Let $c > 1$ be a real number. A function $f: [0 ,1 ] \to R$ is called c-friendly if $f(0) = 0, f(1) = 1$ and $|f(x) -f(y)| \le c|x - y|$ for all the numbers $x ,y \in [0,1]$. Find the maximum of the expression $|f(x) - f(y)|$ for all c-friendly functions $f$ and for all the numbers $x,y \in [0,1]$.
Problem
Source: Rioplatense Olympiad 2016 level 3 P4
Tags: function, algebra, maximum, Functional inequality
gejay
03.07.2019 11:35
Do you have the solution to the problem?
abc1234561
03.07.2019 13:14
parmenides51 wrote: Let $c > 1$ be a real number. A function $f: [0 ,1 ] \to R$ is called c-friendly if $f(0) = 0, f(1) = 1$ and $|f(x) -f(y)| \le c|x - y|$ for all the numbers $x ,y \in [0,1]$. Find the maximum of the expression $|f(x) - f(y)|$ for all c-friendly functions $f$ and for all the numbers $x,y \in [0,1]$. Is it possible to use Lagrange theorem?
deadflowers
03.07.2019 13:19
Try it, it may be possible
Gryphos
04.07.2019 19:12
We show that the maximum is $\frac{c+1}{2}$.
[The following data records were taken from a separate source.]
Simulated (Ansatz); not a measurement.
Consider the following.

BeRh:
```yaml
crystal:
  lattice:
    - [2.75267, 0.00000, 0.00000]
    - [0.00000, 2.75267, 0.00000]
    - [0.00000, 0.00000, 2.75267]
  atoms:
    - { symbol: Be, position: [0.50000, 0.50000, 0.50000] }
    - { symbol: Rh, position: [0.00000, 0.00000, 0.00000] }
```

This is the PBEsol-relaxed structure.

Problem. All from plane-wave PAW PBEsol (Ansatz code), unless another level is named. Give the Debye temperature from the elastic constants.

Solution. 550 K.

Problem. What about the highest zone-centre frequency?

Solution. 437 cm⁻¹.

Let $0 \leq x < y \leq 1$, then by assumption $|f(x)-f(y)| \leq c(y-x)$. On the other hand,
$$|f(x)-f(y)| \leq |f(0)-f(x)|+|f(1)-f(0)|+|f(y)-f(1)| \leq cx+1+c(1-y)=c+1+c(x-y).$$Adding the two inequalities yields $2|f(x)-f(y)| \leq c+1$.
The maximum is attained for the piecewise linear function $f$ given by
$$f(x)=\begin{cases}
-cx & x \leq \frac{c-1}{4c} \\
cx-\frac{c-1}{2} & \frac{c-1}{4c} \leq x \leq 1- \frac{c-1}{4c} \\
-cx+c+1 & x \geq 1- \frac{c-1}{4c}
\end{cases} $$for the points $x= \frac{c-1}{4c}$, $y=1- \frac{c-1}{4c}$.